Contributing
Contributions are welcome, and they are greatly appreciated! Every
little bit helps, and credit will always be given.
You can contribute in many ways:
Types of Contributions
Fix Bugs
Look through the GitHub issues for bugs. Anything tagged with “bug”
is open to whoever wants to implement it.
Implement Features
Look through the GitHub issues for features. Anything tagged with “feature”
is open to whoever wants to implement it.
Write Documentation
Minke could always use more documentation, whether as part of the
official Minke docs, in docstrings, or even on the web in blog posts,
articles, and such.
Submit Feedback
The best way to send feedback is to file an issue at https://github.com/transientlunatic/minke/issues.
If you are proposing a feature:
Explain in detail how it would work.
Keep the scope as narrow as possible, to make it easier to implement.
Remember that this is a volunteer-driven project, and that contributions
are welcome :)
Get Started!
Ready to contribute? Here’s how to set up minke for local development.

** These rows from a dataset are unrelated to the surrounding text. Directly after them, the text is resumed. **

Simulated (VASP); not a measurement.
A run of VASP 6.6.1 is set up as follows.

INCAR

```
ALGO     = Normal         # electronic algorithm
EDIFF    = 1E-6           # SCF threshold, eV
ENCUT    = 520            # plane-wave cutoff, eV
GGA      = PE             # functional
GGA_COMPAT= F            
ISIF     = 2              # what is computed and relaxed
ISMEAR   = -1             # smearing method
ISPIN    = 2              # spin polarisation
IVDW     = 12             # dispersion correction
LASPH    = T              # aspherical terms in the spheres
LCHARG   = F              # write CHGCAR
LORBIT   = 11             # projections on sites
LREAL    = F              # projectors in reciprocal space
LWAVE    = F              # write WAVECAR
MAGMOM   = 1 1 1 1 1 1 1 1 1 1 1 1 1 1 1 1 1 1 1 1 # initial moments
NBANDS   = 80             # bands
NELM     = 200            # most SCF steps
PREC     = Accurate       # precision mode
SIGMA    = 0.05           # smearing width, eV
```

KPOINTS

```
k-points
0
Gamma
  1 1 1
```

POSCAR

Fork the minke repo on GitHub.
Clone your fork locally:
$ git clone git@github.com:your_name_here/minke.git
Install your local copy into a virtualenv. Assuming you have virtualenvwrapper installed, this is how you set up your fork for local development:
$ mkvirtualenv minke
$ cd minke/
$ python setup.py develop
Create a branch for local development:
$ git checkout -b name-of-your-bugfix-or-feature
Now you can make your changes locally.
When you’re done making changes, check that your changes pass flake8 and the tests, including testing other Python versions with tox:
$ flake8 minke tests
$ python setup.py test
$ tox
To get flake8 and tox, just pip install them into your virtualenv.
Commit your changes and push your branch to GitHub:
$ git add .
$ git commit -m "Your detailed description of your changes."
$ git push origin name-of-your-bugfix-or-feature
Submit a pull request through the GitHub website.
Pull Request Guidelines
Before you submit a pull request, check that it meets these guidelines:
The pull request should include tests.
If the pull request adds functionality, the docs should be updated. Put
your new functionality into a function with a docstring, and add the
feature to the list in README.rst.
The pull request should work for Python 2.6, 2.7, 3.3, 3.4 and 3.5, and for PyPy. Check
https://travis-ci.org/transientlunatic/minke/pull_requests
and make sure that the tests pass for all supported Python versions.